MBOM collaboration and cost of change

by Oleg on October 9, 2014 · 2 comments

mbom-collaboration

The only thing that is constant is change. This is very much applies to everything we do around BOM. Engineering and manufacturing eco-system are full of jokes about engineering changes. You maybe heard about renaming “engineering change order” into “engineering mistake order” as well as the correlation between number of engineers and number of ECOs in a company. However, the reality – change orders are one of the central elements of engineering and manufacturing life. And it is primarily related to bill of materials. Once defined, we keep changing BOMs through the lifecycle of the product. ECOs are helping us to do so.

In my yesterday post (Manufacturing BOM dilemma), I discussed the complexity of manufacturing BOM. Fundamentally, MBOM is reflecting manufacturing process, which is by itself defined by both – product information coming from engineering department and by part and other related information coming from manufacturing systems (MRP / ERP). The collaboration between these two systems is never easy. This is one of the reasons why MBOM management process is struggle to find the right place in many companies.

One of the suggestions made in comments was to use PLM system as BOM manager and run ECO/ECR processes each time we need to make a change in bill of material. Such process will insure ERP will be always updated with the last information about BOM. My initial thinking – this is very straightforward way to manage it and I’ve seen it in many companies. On second thought, maybe there is a better way to manage that.

As I mentioned before, changes to the bill of material are a controversial topic. My hunch every company should have a policy how to manage BOM changes. From my experience I can classify three major type of changes to bill of materials: 1/mistakes; 2/materials and/or parts changes; 3/arbitrary changes (liabilities, etc.). In many situations, BOM changes can lead to significant cost related to material scrap, additional material planning, etc. On the other side, every change related to materials, process optimization and manufacturability should be synchronized back into PLM system. So, maybe, ECO/ECR is not a right way for engineering/manufacturing collaboration these days?
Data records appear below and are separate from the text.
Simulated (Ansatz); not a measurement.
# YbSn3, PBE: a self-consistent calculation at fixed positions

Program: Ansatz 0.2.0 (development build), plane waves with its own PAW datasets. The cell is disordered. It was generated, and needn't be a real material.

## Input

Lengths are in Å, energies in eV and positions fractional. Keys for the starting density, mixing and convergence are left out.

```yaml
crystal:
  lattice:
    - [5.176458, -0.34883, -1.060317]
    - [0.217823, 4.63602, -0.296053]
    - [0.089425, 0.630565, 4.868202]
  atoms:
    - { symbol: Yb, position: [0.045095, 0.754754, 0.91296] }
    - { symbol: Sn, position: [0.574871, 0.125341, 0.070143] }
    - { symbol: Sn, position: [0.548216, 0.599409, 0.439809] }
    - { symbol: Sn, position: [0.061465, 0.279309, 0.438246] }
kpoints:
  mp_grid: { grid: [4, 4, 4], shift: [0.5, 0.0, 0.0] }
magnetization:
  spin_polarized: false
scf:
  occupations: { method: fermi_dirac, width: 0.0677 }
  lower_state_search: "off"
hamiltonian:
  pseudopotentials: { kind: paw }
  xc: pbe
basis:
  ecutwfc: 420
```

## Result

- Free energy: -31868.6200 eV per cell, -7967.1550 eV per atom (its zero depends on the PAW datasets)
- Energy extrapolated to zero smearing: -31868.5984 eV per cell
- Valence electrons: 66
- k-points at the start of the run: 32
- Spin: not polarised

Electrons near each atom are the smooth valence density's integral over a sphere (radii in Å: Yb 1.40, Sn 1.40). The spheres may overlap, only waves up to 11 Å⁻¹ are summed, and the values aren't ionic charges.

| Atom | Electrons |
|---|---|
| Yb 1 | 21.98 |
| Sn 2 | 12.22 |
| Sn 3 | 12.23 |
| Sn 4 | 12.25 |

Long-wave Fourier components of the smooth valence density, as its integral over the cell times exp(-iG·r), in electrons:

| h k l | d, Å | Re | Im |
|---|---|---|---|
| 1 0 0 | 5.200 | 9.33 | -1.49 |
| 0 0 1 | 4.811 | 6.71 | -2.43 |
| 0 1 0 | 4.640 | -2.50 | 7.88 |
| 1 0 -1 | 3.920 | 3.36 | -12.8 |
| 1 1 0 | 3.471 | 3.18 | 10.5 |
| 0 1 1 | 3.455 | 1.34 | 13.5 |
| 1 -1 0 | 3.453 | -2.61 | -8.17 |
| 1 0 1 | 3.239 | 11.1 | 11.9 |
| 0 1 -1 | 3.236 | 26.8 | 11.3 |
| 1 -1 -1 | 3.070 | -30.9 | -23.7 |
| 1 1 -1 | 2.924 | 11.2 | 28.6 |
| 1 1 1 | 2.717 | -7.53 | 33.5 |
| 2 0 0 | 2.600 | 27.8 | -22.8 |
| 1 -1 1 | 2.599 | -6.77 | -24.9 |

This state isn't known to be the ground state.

The life was good when engineers were able to through BOM over the wall of manufacturing department and finish their job. This is not a reality we live in today. Engineering and manufacturing should maintain a very close relationships by developing and optimizing manufacturing processes. Sometimes, the solution is purely manufacturing. However, very often, redesign or additional level of product engineering optimization required to reduce product cost or bring product to market faster. Maybe it is a time for both engineering and manufacturing department to develop new practices how to collaborate on BOM? Abandoning old fashion ECR/ECO processes for engineering/manufacturing collaboration can be a first step into this change.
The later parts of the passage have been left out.